`Are you married or do you live in Kenya'

The aficionadoes of scandalous gossip about British colonial high society still like to recall a classic case of murder in Happy…

The aficionadoes of scandalous gossip about British colonial high society still like to recall a classic case of murder in Happy Valley. That was the enclave in the White Highlands of Kenya, Juanita Carberry recalls, where the sexual escapades of British aristocrats in exile inspired the question "Are you married or do you live in Kenya?"

Even the married who lived there in the Imperial twilight behaved as if they weren't. The most notorious philanderer of all was one Josslyn Victor Hay, Earl of Erroll, a Scotsman who was noted for orgiastic house parties with a lot of drink and drugs and the seduction of his friends' wives. All white residents of Kenya before the country's independence had guns, so it is surprising that it was not until 1941, eighteen years after his arrival, that somebody killed Lord Erroll with a bullet in the head.

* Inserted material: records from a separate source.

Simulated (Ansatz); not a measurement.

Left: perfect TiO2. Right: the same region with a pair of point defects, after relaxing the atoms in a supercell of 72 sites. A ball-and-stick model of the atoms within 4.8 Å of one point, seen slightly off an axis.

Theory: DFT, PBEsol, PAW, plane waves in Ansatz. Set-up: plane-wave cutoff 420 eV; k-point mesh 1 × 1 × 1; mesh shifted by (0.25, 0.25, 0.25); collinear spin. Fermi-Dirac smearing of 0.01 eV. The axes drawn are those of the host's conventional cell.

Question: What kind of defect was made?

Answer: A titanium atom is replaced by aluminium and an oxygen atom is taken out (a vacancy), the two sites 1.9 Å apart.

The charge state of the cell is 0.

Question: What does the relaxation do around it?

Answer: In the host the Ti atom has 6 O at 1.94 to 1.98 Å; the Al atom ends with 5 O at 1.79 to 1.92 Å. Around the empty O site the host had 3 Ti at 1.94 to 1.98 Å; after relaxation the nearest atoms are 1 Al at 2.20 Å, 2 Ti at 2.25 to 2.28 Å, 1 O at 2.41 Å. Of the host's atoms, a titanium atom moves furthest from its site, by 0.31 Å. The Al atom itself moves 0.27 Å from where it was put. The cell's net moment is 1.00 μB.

The Nairobi police and most of the Happy Valley set suspected that the murderer was Sir Delves Broughton, whose new bride and Erroll had been having a conspicuous affair. The author's family had sometimes provided their home as the lovers' rendezvous. The Carberrys had probably been the last to see Broughton on the night of the murder. When the case came to trial, Juanita and her stepmother, June Carberry, were called as witnesses for the defence. June did such a good job, swearing that Broughton had been too drunk to commit a murder and walk two miles home afterwards, that Juanita's testimony was not required. Broughton was acquitted.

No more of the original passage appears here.